Calculate the covariance matrix and correlation plot. Comment on any important characteristics for PCA
# Covariance matrix:
print("Stars Covariance Matrix:")
## [1] "Stars Covariance Matrix:"
round(cov(stars), digits = 1)
## Ascension Declination Mag10 Mag_Earth Log_Dist
## Ascension 48.2 4.7 0.1 0.6 -0.1
## Declination 4.7 1730.7 2.4 5.9 -0.7
## Mag10 0.1 2.4 0.7 0.4 0.1
## Mag_Earth 0.6 5.9 0.4 2.8 -0.5
## Log_Dist -0.1 -0.7 0.1 -0.5 0.1
The covariance matrix shows that declination has a much, much larger variance than all the other variables, and log_dist and mag10 have very low variances, below 1, indicating the data needs to be rescaled. If not, declination will dominate the first PC and log_dist and mag10 will be ignored.
ggcorrplot(
corr = cor(stars),
method = "square",
type = "lower",
colors = c("tomato", "white", "steelblue"),
hc.order = T,
ggtheme = theme_test,
lab = T
)
There is a strong correlation between log_dist and mag_earth, but none of the other variables have a strong association. No clear evidence of a linear dependency just from the correlation plot.
Create the scatterplot matrix for the starts. Does there appear to be a problem with multicollinearity?
ggpairs(
data = stars
)
No clear problem with multicollinearity since most of the plots are fairly random.
Using the correlation matrix, perform PCA. How many PCs should be included? Justify your answer
# Performing PCA
star_pc <-
prcomp(
x = stars,
scale. = T
)
# Creating the scree plot
fviz_screeplot(
star_pc,
choice = "eigenvalue",
geom = "line"
)
Based on the scree plot, there appears to be 4 PCs, and the last PC has a eigenvalue (variance) of 0, indicating that there is a linear dependency in the data.
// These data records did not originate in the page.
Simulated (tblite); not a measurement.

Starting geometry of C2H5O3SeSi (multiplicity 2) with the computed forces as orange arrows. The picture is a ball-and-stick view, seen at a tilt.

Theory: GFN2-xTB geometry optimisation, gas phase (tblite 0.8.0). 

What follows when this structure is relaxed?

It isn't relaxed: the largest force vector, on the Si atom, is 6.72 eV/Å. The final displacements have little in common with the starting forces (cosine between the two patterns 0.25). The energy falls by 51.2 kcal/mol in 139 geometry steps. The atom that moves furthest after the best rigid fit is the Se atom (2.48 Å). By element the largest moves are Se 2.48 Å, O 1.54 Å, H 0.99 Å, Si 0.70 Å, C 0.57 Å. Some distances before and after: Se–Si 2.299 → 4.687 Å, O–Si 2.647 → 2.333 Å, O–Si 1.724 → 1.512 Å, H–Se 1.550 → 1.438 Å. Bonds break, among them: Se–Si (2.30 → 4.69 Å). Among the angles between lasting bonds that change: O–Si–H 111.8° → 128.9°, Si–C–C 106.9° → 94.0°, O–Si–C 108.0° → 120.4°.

Let’s check the cumulative variance:
summary(star_pc)
## Importance of components:
## PC1 PC2 PC3 PC4 PC5
## Standard deviation 1.373 1.0784 0.9957 0.9802 1.746e-15
## Proportion of Variance 0.377 0.2326 0.1983 0.1922 0.000e+00
## Cumulative Proportion 0.377 0.6096 0.8078 1.0000 1.000e+00
The first PC has a larger variance than PC2, PC3, and PC4, and those 3 all have about the same variance of about 1. Because the variance of PC2 and PC3 and PC4 are all about the same, if we keep PC2, we should also keep PC3 and PC4. So we should use 4 PCs.
**Interpret the first 2 PCs. Only include the variable in the interpretation if its contribution to the PC is greater than 0.45.
star_pc$rotation |>
data.frame() |>
dplyr::select(PC1, PC2)
## PC1 PC2
## Ascension 0.07188780 0.1534198
## Declination 0.10895180 0.3718865
## Mag10 0.01654733 0.8588054
## Mag_Earth 0.70465407 0.1710202
## Log_Dist -0.69724492 0.2671482
PC1: It appears to be the difference in Mag_Earth and Log_Dist
PC2: It is mostly Mag10
fviz_pca_biplot(
star_pc,
geom = "point"
)
The horizontal axis is mostly the difference between mag_earth and log_dist since they are the most horizontal and the longest.
The vertical axis is almost all Mag10
Yes, the biplot confirms out previous interpretation.
Create a biplot for the 3rd and 4th PC. What can you determine about these 2 PCs?
fviz_pca_biplot(
star_pc,
geom = "point",
axes = c(3, 4)
)
PC3 is just Ascension while PC4 is just Declination.
What does the last PC tell you about the 5 variables?
star_pc$rotation |>
data.frame() |>
dplyr::select(PC5) |>
round(digits = 3)
## PC5
## Ascension 0.000
## Declination 0.000
## Mag10 0.339
## Mag_Earth -0.666
## Log_Dist -0.665
The last PC shows that the linear dependency in the data is:
Mag10 = 2\(\times\)Mag_Earth + 2\(\times\)Log_dist
or
1/3Mag10 = 2/3Mag_earth + 2/3Log_dist
ggplot(
data = stars,
mapping = aes(
x = 2*Log_Dist/sd(Log_Dist) + 2*Mag_Earth/sd(Mag_Earth),
y = Mag10
)
) +
geom_point() +
labs(
x = "2 Log Distance + 2 Magnitude at Earth",
y = "Magnitude 10"
)
From either biplot in e) or f), can you tell that there are different groups in the stars?
fviz_pca_biplot(
star_pc,
geom = "point"
)
fviz_pca_biplot(
star_pc,
geom = "point",
axes = c(3, 4)
)
There aren’t any clear groups in the data, but there might be some indication of 2 groups using the 3rd PC (Ascension). Looking back at the density plot from Ascension, it is bimodal, indicating there are probably 2 groups.